“Tunisia ranks first among other favorite travel destinations for the Russian tourists. A significant increase was recorded during the first five months of 2016 comparing to the last year as well as 2013, when a record number of 300,000 tourists from Russia traveled to Tunisia. This year we are expecting to host over half a million of Russian tourists,“ Ali Goutali said.
Goutali told Sputnik in February that the number of Russian tourists who visited Tunisia in 2015 fell nearly fivefold comparing with the previous year data after a number of terrorist attacks in the North African country. He also stressed that Tunisia could benefit from tourism ties with Russia in view of the travel restrictions that Russia imposed on Egypt and Turkey.
The Tunisian island of Djerba and the coastal town of Zarzis, popular tourist destinations located near the Libyan border, are protected from the potential terrorist threat as well as other resorts throughout the country, Ali Goutali said.
"Tourist security and safety remains our utmost priority. In collaboration with some western countries, Tunisia has recently undertaken very strict measures matching the European standards to secure airports, tourist resorts, hotels and entertainment areas, including on the Djerba island and in the city of Zarzis,” Ali Goutali said stressing that “Tunisia has secured its border with Libya after the last year terror acts.”
According to Goutali, Tunisia plans to resume direct flight to Moscow at the end of June to facilitate the increased tourist flow from Russia.
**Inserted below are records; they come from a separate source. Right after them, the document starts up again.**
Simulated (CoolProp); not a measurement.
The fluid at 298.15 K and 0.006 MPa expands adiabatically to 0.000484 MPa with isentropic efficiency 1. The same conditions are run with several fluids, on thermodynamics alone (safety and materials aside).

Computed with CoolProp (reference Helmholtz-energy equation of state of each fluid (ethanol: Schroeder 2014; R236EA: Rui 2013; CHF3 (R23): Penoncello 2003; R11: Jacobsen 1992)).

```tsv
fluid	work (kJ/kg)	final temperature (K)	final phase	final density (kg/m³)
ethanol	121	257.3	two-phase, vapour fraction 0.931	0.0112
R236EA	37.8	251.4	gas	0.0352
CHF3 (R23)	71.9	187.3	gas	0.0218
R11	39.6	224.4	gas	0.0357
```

Russia imposed a ban on flights to and from Egypt after a Russian-operated Airbus A321 crashed on October 31 en route from the Egyptian resort of Sharm el-Sheikh to St. Petersburg as a result of an explosion on board, killing all 224 passengers. Daesh, outlawed in Russia, claimed responsibility for the attack.
In March 2015, a group of gunmen dressed in military uniforms opened fire on tourists at the Tunisian National Bardo Museum near the parliament building in Tunis, killing 22. In June, a lone gunman concealed an assault rifle in an umbrella and fired at tourists on a beach in Sousse, Tunisia, killing 38. Daesh jihadist group claimed responsibility for both attacks.